Borrowers see interest-only loans in bad light

By Gerv Tacadena

Australian borrowers' negative sentiments over interest-only loans have worsened over the past year.

Australian borrowers' negative sentiments over interest-only loans have worsened over the past year, reflecting the regulatory policy of the Australian Prudential Regulation Authority (APRA), which has put a limit on interest-only lending.

According to the latest Gateway Bank study, the negative sentiment about interest-only loans has risen by 2% year-on-year. Despite this, the number of borrowers who have taken or considered taking on an interest-only home loan increased by 4% this year.

People with interest-only mortgages should be able to come up with strategies to ensure that any shortfall in their budgets would not become critical, according to Gateway Bank CEO Paul Thomas.

Also Read: ​What should you do when the interest-only period ends?

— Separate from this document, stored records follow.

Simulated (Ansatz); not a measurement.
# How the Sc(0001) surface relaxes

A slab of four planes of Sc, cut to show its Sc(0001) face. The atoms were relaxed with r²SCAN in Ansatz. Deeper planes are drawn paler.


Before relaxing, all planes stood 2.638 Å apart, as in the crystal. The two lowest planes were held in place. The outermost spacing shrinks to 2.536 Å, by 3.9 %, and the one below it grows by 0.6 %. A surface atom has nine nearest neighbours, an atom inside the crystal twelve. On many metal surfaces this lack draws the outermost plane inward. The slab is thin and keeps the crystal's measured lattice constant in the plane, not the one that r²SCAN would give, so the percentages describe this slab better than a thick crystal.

"Mortgage holders currently on interest-only repayments should make financial planning and budgeting a core priority well in advance of the end of their interest-only period," he said.

Early this year, the Reserve Bank of Australia issued a warning that 30% of interest-only mortgages are set to shift to principal-and-interest over the next three years. This translates to $120bn worth of interest-only loans becoming principal-and-interest.

The central bank said the shift would result in roughly 1.5 million borrowers who will be subject to higher monthly repayments.

Thomas said homeowners should not be tempted to extend their interest-only period or refinance to another interest-only loan, as it would only keep them from having financial freedom.

"Repayments could be set to rise up to 40% as loans roll over to principal-and-interest,” he said. “This is a significant surge that will surely hit hard for families’ bottom lines. The earlier you begin to switch to principal-and-interest repayments, the sooner you’ll be able to build up equity on your properties and grow your wealth."